Tills have been ringing busily in malls and stores around New Zealand as people stock up for tomorrow's feasting and festivities.
But how much have we actually spent? Paymark collates all the figures on Christmas spending and its spokesman, Darren Hopper, said Saturday was the biggest day for transactions, with an average of 182 transactions a second.
In one particularly busy minute on Saturday afternoon an incredible 10,500 transactions were handled.
Mr Hopper said retailers are likely to be pleased but unexcited with this year's Christmas spending, as the running total for December's first 23 days was only up 1 percent compared with last year.
"The impact of Black Friday is now clear with a peak in November followed by a flat period for the start of December and a strong pick-up towards the end of the Christmas period."
The biggest day spending-wise was 20 December when $296 million crossed the country's counters, a figure slightly less than last year's peak of $299m on 22 December.

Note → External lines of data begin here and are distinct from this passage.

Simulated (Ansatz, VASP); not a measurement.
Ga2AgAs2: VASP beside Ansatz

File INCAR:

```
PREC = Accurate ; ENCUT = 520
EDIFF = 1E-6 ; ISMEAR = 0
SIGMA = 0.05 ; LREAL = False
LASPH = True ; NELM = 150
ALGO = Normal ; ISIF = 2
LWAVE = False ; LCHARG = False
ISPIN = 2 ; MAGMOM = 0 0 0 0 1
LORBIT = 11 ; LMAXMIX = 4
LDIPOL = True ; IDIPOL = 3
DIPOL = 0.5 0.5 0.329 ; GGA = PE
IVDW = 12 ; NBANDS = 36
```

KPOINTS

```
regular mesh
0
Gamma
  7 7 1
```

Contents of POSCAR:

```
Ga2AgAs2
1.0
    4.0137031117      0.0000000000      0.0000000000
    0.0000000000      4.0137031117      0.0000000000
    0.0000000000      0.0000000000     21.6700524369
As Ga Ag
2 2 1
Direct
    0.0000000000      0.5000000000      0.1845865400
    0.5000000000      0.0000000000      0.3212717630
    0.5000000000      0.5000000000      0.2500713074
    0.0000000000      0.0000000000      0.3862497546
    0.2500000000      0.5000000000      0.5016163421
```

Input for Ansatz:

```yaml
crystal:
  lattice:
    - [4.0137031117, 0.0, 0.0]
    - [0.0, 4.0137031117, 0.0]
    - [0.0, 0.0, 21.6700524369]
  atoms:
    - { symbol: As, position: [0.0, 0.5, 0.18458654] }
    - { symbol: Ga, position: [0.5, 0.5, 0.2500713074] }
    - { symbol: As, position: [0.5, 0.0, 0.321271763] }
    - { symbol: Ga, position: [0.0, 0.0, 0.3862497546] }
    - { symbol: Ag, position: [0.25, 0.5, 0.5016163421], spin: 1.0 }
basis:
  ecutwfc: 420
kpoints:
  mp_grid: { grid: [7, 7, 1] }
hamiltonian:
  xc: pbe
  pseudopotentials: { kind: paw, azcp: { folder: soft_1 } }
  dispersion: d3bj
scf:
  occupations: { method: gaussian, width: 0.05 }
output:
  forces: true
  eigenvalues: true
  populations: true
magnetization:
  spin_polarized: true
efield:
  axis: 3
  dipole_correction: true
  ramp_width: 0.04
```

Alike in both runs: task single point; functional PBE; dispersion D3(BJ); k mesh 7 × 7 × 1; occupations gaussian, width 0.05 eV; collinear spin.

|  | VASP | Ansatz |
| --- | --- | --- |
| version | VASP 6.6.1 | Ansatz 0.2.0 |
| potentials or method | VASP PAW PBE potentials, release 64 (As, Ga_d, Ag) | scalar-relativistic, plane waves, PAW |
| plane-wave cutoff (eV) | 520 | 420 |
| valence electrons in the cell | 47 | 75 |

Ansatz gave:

However, Mr Hopper said overall spending for this month is on track to hit $5 billion once Christmas Eve shopping is tallied up.
"Christmas Eve is often the busiest spending day of the year, however when [it] falls on a Monday, as it has this year, the shopping tends to get spread over the previous days as well."
He said there have been differences in certain types of spending this year, compared with last.
"Spending last week amongst jewellery and watch merchants was down slightly (.02 percent) on last year, while boaties should not expect too much for Christmas as marine merchant annual spending growth was also a meagre 0.2 percent."
He said food and liquor spending took greater prominence last weekend, with spending on those items up 32 percent on the previous weekend as households stocked up for Christmas.
The total spent on those items was $130.5m, before Christmas Eve spending is factored in.
Palmerston North experienced the biggest percentage increase in spending compared with last year, rising 8.6 percent.
On the other hand Gisborne, South Canterbury, the West Coast and Wairarapa all saw a decrease in spending compared with the festive period of 2017.
Mr Hopper said those falls could be because sometimes people in the regions are more organised with their Christmas shopping. Unlike in the big cities, it is not so easy to pop down the road and pick up some last-minute items, he said.